Here at Balisage we talk about markup, most often declarative markup. We talk about XML and
use of what we call the XML stack.
We talk about how powerful explicit markup is, and we whine
about people who should
be using it but aren’t. We lament the lack of respect we get and moan about
not understanding why XML hasn’t taken over the world of data interchange.

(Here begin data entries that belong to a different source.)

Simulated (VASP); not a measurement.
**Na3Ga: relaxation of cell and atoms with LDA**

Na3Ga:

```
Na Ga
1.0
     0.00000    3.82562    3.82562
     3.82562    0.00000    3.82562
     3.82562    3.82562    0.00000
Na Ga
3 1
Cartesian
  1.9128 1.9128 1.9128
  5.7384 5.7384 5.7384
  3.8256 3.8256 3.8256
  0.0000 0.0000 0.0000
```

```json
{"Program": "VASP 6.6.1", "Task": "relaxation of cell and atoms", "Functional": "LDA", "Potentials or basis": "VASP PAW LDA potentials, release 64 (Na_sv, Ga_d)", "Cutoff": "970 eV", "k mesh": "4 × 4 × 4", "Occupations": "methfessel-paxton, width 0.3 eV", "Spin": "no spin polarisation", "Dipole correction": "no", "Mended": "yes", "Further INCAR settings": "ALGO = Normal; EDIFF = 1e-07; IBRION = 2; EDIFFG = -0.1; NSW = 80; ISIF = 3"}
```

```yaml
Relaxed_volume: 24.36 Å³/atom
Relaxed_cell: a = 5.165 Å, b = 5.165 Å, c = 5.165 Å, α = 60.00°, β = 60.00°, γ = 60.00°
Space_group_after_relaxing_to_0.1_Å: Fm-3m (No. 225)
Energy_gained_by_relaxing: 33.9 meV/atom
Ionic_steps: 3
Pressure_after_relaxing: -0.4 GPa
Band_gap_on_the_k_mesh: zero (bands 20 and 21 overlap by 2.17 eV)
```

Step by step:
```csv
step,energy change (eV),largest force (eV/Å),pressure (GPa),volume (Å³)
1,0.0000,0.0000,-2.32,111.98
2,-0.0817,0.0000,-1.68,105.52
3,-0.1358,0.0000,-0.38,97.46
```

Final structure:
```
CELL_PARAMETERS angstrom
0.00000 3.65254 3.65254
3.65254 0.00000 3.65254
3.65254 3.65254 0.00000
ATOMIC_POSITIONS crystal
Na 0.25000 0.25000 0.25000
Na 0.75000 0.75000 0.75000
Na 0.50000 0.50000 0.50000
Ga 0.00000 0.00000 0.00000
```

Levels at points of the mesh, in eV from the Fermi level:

In my opinion, the XML market has been moderately successful selling a package that includes: some philosophies (declarative and generic markup), a syntax, some programming languages (XSLT, iXML), some associated specifications, and some tools. We sell the proposition that there are significant advantages to creating, managing, and deploying content our way, and if users cannot create content in generic markup (XML) they should up-convert their content as soon as possible. This way they will be able to do multiple things with it, use many tools, be vendor independent, and we hint that they may find that their documents can suddenly play the piano and tap dance. We tell then that they should use explicit, generic markup. AND they must, we tell them, use pointy brackets. AND they must leave Perl and Python in the dust and commit to XSLT (or iXML and XSLT). AND all of their code must be declarative and side-effect free. We tell them that their documents are trash, the programs they have worked for years to master are useless, and that they are once-again beginners. We push this as an all or nothing proposition.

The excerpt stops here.